# Not compact embedding

• Nov 20th 2011, 01:44 AM
AlexanderW
Not compact embedding
Hi,

how to prove, that for $\displaystyle n=1$ and $\displaystyle \Omega:=(0,1)$ the embedding $\displaystyle C^0(\overline{\Omega}) \to L^2(\Omega)$ is not compact?

I've got a hint, to use the sequence $\displaystyle f_k(x)=\sin(\pi k x)$ with $\displaystyle k \in \mathbb N$. So, I should prove, that the space is not sequentially compact.

Please can you help me?

Bye,
Alexander
• Nov 20th 2011, 04:03 AM
girdav
Re: Not compact embedding
The sequence $\displaystyle \{f_k\}$ is weakly convergent in $\displaystyle C^0(\overline{\Omega})$ but it's not strongly convergent in $\displaystyle L^2(\Omega)$.
• Nov 20th 2011, 02:13 PM
Jose27
Re: Not compact embedding
An argument without weak topologies would be: $\displaystyle \| f_k\| _{C^0} = 1$, but $\displaystyle \| f_k\|_{L^2} = 2\pi$ (I think, haven't checked this is the correct value, the fact is that this norm is constant) and $\displaystyle f_k$ is orthogonal in $\displaystyle L^2$.
• Nov 21st 2011, 02:32 AM
AlexanderW
Re: Not compact embedding
Hi,
thank you for your hints. By definition, a sequence $\displaystyle \{x_k\}$ in a banach space $\displaystyle X$ is weakly convergent to an element $\displaystyle x\in X$ , if $\displaystyle f(x_k) \to f(x)$ for every $\displaystyle f \in X^*$, where $\displaystyle X^*$ denotes the dual space of $\displaystyle X$.
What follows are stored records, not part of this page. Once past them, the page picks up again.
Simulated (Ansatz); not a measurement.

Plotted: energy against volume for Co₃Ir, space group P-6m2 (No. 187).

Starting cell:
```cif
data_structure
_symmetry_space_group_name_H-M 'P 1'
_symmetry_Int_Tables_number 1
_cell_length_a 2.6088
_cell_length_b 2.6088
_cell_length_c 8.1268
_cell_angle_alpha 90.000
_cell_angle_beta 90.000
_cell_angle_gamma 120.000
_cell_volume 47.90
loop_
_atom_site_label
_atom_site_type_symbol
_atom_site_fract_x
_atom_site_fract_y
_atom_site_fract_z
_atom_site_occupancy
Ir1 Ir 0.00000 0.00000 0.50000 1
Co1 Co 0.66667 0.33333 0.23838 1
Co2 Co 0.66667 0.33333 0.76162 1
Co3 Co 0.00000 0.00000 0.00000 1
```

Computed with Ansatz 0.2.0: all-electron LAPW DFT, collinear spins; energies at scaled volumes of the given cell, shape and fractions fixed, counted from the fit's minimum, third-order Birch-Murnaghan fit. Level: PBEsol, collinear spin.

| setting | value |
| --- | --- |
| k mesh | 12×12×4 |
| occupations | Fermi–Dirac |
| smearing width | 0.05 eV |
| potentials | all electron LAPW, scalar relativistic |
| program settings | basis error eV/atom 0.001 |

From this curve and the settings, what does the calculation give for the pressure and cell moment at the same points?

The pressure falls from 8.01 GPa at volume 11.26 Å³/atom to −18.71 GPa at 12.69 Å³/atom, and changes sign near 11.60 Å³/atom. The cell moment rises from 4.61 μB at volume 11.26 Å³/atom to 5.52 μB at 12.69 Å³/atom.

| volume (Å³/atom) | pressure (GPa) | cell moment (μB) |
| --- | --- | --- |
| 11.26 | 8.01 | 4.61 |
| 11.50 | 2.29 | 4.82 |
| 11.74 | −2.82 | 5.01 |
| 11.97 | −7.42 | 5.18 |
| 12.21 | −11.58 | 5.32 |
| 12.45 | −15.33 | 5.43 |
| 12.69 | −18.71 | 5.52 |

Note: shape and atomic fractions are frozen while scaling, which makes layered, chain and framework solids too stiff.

The dual space of $\displaystyle C^0([0,1])$ is the space of all linear functions $\displaystyle C^0([0,1]) \to \mathbb R$. So I have to prove that there exists a $\displaystyle f$, with $\displaystyle g(f_k)= g(\sin (\pi k))\rightarrow g(f)$ for all $\displaystyle g:C^0([0,1]) \to \mathbb R$ ?
($\displaystyle f_k(x)=\sin(\pi k x)$)
How to find this $\displaystyle f$?

Now to the other statement:
Do I have to prove that there is no $\displaystyle \widetilde{f}$ with $\displaystyle \left \| \sin(\pi k) - \widetilde{f}\right \|_2 \to 0$ ?

Bye,
Alexander
• Nov 21st 2011, 12:59 PM
girdav
Re: Not compact embedding
You can show that $\displaystyle \{f_k\}$ converges weakly to $\displaystyle 0$. Then use the characterization of the dual space of $\displaystyle C^0(\overline{\Omega})$.